N. Korea Says No U.S. Talks Planned as Pence Heads to Seoul

SEOUL, South Korea (Reuters) —
U.S. Vice President Mike Pence inspects the control center at the U.S. Air Force Yokota base in Fussa, on the outskirts of Tokyo, Japan, Thursday. (Reuters/Shizuo Kambayashi/Pool)

North Korea has no intention of meeting U.S. officials during the Winter Olympics that start in South Korea on Friday, state media reported, dampening hopes the Games will help resolve a tense standoff over the North’s nuclear weapons program.

U.S. Vice President Mike Pence, who described North Korea as the world’s most tyrannical regime, arrived in South Korea on Thursday ahead of the opening ceremony in the mountain resort of Pyeongchang, just 50 miles from the heavily armed border with the reclusive North.

The ceremony will also be attended by a senior delegation of North Korean officials, including the younger sister of leader Kim Jong Un and the North’s nominal head of state, Kim Yong Nam.

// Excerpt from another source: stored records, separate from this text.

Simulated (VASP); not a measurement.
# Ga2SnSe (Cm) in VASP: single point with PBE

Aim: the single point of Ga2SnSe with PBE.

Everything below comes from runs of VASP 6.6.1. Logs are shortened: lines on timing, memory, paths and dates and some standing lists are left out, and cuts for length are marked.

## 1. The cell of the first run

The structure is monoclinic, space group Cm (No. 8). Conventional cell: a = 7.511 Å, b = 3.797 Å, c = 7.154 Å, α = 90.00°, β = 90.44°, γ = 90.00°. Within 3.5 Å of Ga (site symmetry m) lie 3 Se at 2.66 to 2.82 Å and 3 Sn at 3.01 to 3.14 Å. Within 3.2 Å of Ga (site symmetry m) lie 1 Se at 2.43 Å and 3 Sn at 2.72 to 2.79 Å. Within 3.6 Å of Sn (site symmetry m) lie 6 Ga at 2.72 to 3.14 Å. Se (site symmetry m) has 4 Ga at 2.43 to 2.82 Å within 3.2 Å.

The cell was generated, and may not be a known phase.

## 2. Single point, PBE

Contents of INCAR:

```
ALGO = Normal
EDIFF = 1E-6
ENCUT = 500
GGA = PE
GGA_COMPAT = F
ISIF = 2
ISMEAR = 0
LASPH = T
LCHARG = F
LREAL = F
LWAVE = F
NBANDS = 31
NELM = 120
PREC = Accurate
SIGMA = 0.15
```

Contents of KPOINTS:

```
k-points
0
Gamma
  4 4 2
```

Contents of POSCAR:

The sister, Kim Yo Jong, and other members of her entourage will travel by private jet to Seoul’s Incheon International Airport on Friday afternoon, North Korea informed the South on Thursday.

The North’s delegation, including Kim Yo Jong, will also meet South Korean President Moon Jae-in and have lunch with him on Saturday.

“We have never begged for dialogue with the U.S. nor in the future, too,” the North’s KCNA news agency reported, citing Jo Yong Sam, a director-general at North Korea’s Foreign Ministry.

“Explicitly speaking, we have no intention to meet with the U.S. side during the stay in South Korea … Our delegation’s visit to South Korea is only to take part in the Olympics and hail its successful holding.”

Pence said the United States had not requested talks with North Korean officials, but left open the possibility of some contact.

“But if I have any contact with them, in any context, over the next two days, my message will be the same as it was here today: North Korea needs to, once and for all, abandon its nuclear and ballistic missile ambition,” Pence told reporters as he left Japan.

Earlier in the week, Pence said Washington would soon unveil “the toughest and most aggressive round of economic sanctions on North Korea ever.”

South Korea wants to use the Olympics to re-engage with North Korea and open the way for talks to resolve one of the world’s most dangerous crises, in which President Donald Trump and Pyongyang have swapped bellicose threats of nuclear war.

Hinting at more engagement with Pyongyang, Seoul said it would be open to discuss resuming tours to North Korea’s scenic Mount Kumgang once the security of tourists was guaranteed and conditions relating to North Korea’s nuclear program were met.

In Beijing, Chinese Foreign Minister Wang Yi told reporters that China saw the Olympics as a first step towards “everyday, uninterrupted” dialogue.

All sides, not just the two Koreas, needed to work hard and dialogue between the United States and North Korea should be expanded for this to happen, Wang said.

“You can’t have it that one person opens the door and another closes it,” he said.

Pence will meet Moon on Thursday. On Friday, before he attends the Olympic opening ceremony, Pence will visit a memorial for 46 South Korean sailors killed in 2010 in the sinking of a warship that Seoul blamed on a North Korean torpedo attack.

Pence is taking along the father of Otto Warmbier, an American student who died last year after being imprisoned in North Korea for 17 months.